Now, I think that's kind of a fallacy really. A really lazy programmer won't bother with the efficient solution, and just plods along doing whatever works. Perhaps there is a Ballmer-peak-esque point where laziness yields maximal efficiency, however. Indulge me in a brief allegory from the engagement implementation.
In Skirmish, there are two tables of hostile-entity information retained. First is engagement, which is a constant value, and is recalculated every 2 seconds. Second is damage-threat, which is additive, but decays at a rate of 5% per second. The only important yield from all this data is knowing which entity is on top of each table, and then combining the two tables to know which entity is the overall 'winner'. Remember, the entire system is event based, so we won't be asking who is on top and reacting. Rather, we need the system to tell us when the top entity changes. Furthermore, we apply a threshold, and define this threshold to be 10%. Only when a new entity reaches 110% of the current maximal entity, will the event fire.
So there are three cases. First, a newly applied engagement value trumps the current top. This is extremely easy. We are informed when engagement changes, so we can easily fire the event if the math is correct. The damage-decay is easy to manage, since at any given time we can compute the new value correctly and easily. Equally easy, is when a newly applied engagement value is the previous top, and is now no longer top. Very easy to implement.
Second, a newly incoming damage-threat rises above. Also easy for the same reason.
The only tricky case is handling transitions due to damage-threat decay. Herein there are several cases as well. First, one damage-threat drops below another due to decay. But HA! This is easy. Each threat decays the same exponential rate, so they are guaranteed to never cross, however long time passes! Piece of cake, unless someone decides they want damage-threat to decay at different rates per class. We'll just pretend that'll never happen for now.
And now the point. What if damage-threat decays below 90.9% of the top engagement threat, so that engagement is now 10% greater than damage-threat? Since the decay is implicit (that is, it is never calculated and assigned a new value), we would have to compute the future time where the decay reaches 90.9% of max engagement, set a timer, and wait till then. While the scheduling system World is written on makes that sort of thing easy, I think you can guess my reaction. I decided that that was too much effort, got lazy, and forgot about it.
Later I grumbled a bit and decided I polish the implementation off and get it right. But I realized a curious thing. The timer will NEVER FIRE. That's right. If I implemented the delayed decay transit system, it would never be relevant.
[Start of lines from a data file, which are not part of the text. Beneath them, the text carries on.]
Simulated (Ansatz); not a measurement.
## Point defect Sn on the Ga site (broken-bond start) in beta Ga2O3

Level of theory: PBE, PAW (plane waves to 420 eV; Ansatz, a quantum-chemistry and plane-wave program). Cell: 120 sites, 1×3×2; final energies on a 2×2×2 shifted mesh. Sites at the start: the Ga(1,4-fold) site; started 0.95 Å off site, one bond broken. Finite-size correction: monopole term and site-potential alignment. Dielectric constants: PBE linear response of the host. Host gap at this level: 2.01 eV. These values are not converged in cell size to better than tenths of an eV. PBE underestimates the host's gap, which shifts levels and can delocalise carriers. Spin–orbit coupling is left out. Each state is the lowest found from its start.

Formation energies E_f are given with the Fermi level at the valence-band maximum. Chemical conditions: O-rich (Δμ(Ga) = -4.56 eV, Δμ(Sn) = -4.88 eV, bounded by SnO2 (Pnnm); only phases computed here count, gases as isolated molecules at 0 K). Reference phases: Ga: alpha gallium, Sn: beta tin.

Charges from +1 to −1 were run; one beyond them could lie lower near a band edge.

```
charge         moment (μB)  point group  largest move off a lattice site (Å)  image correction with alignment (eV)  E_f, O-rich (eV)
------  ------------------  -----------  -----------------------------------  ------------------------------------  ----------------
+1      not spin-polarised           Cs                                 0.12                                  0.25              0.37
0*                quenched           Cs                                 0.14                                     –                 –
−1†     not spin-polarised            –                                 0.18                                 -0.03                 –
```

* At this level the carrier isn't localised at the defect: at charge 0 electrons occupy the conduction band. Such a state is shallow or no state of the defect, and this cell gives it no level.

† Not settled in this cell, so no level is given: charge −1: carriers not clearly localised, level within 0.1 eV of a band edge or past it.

Two simple facts combine to put a constraint on the time the decay would require. First, know we have a 10% threshold for the top damage-threat to be relevant. Then know that there is a 5% decay per second on damage-threat, and then note the 2 second recalculation of engagement.
In the 2 seconds before engagement is reassigned, there is only marginally more than 10% of decay possible. So it'll never transit, or if it did, it'd only be minutely before the engagement ping would fire anyway. Horray for laziness!
Actually, all that is wrong.
The 10% threshold is for overcoming threat. It could be that at the 2 second mark, entity A has 100 damage threat, and entity B has 109 engagement, and entity A is currently the 'top' entity, since B has not crossed the threshold. In this case the transit would need to fire in about .2 seconds, in order to be correct.
But you know what? It doesn't matter. The end effect is that in extremely rare cases, damage-threat will not be overcome by engagement immediately, and instead will need to wait a very rare worst case of 2 seconds. If that becomes a gameplay disaster, then you can call me wrong and make me write the bloody algorithm.
Guess I'm Lazy.